Vanessa Notley: I always start with drawings. The project I am working on right now, it really has to do with the word vestibule. That sort of halfway house between inside and outside. In English, it is also called a “mudroom”, as it’s where you take off your boots, because there are muddy. For me, the vestibule was this area that is sort in your inner ear, in your eye, and also in a woman’s sexual organ. It is that they are not quite in and not quite out, but it is a place where information can get filtered. So, I started working around the word “vestibule”, and then I started to do drawings of this ear trumpets and all these accessories, that kind of had to do with the sense of hearing. They are fantastic objects. You see this from the eighteenth century, they are really beautiful. I was basically drawing, and at some point, the vestibule can be like a mosaic type. It got the ground, it got the patterns, it got a motive. You got these forms. It is a filter. They started off with drawings and then got to the sculptures. Age of Artists: Where does your inspiration, ideas and topics come from?
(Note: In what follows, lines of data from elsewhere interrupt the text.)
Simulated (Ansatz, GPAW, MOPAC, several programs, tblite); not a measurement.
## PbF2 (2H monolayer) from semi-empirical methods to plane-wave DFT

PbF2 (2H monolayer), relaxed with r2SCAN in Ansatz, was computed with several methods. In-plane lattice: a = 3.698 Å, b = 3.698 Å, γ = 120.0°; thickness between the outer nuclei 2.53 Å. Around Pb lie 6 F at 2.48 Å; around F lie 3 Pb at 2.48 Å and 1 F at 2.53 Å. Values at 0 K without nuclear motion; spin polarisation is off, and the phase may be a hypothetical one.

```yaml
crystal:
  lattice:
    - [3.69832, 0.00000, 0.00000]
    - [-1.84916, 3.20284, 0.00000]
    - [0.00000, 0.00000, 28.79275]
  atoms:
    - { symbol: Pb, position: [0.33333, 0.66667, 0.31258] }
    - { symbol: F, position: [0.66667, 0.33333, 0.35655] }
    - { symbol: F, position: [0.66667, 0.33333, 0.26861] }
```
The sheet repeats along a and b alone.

Vanessa Notley: Mostly books, I would say. Books, images, scientific drawings and words. There is a certain type of literature that I really like, it is the nineteenth century British literature, where you got these portraits of people, who are, at the same time, incredibly seductive and also very clumsy. I mean the people are, the characters got these two sides to them, that was always something what I liked. Or describing spaces, or objects, or people, or characters, or a situation in this kind of elegant way, really to say something that is kind of naughty. It is easily ten years ago that I tried to illustrate, not really a sentence, but it is the starting point that makes me think about the words, about how they get translated, how they get mistranslated, what’s really being said. A lot comes from books and from reading.

Age of Artists: Are there things that mattered in the past, but not so much anymore today?

Vanessa Notley: I think I am really quite constant. I can get up and go anywhere. I just need a chair and do exactly the same thing. What is not constant obviously is the environment and the people that I am around. That obviously has an influence, but there is nothing that I sort of let go.

Age of Artists: As you mentioned the environment, is there anything else what you need besides a chair?

Vanessa Notley: Really in the end, it is material stuff you need. You need a space, you need a little bit of money to be able to buy stuff, you need some heating when it is cold [laughs]. But apart from that… No. A chair.

Age of Artists: What about daylight for example?

Vanessa Notley: That’s the thing, I don’t necessarily need it. My sculptures need light, my drawings need light. But it doesn’t matter if it is a northern light or not a northern light. I don’t use colors. I only use it to exaggerate something. I am not a colorist. I wouldn’t be happy to work in a cellar, but I don’t need daylight to work. For me, the most important thing is time. I teach as well, so I basically teach from Wednesdays through Saturdays non-stop. So when I have got the Sunday, Monday, Tuesday and I call them “plage d’horaire”, I just love it. All of a sudden, time becomes tangible. It is same for the holidays. For me the most important thing is actually having body of time, where I can work.

Age of Artists: Do you have a specific working process?

Vanessa Notley: Sort of yes and no. I always start off with drawings and lots of notes as well. This whole thinking as well. So much goes on in your head. Sometimes you write things down, sometimes you don’t. But the sculptures that I make, the process is basically the same as it would be to make cloth. I have a sheet of metal, I cut it out and build it together again. I like the cutting side of metal, the pure align and welding is something quite magic. I mean it is the process that I quite enjoy, but that is technical.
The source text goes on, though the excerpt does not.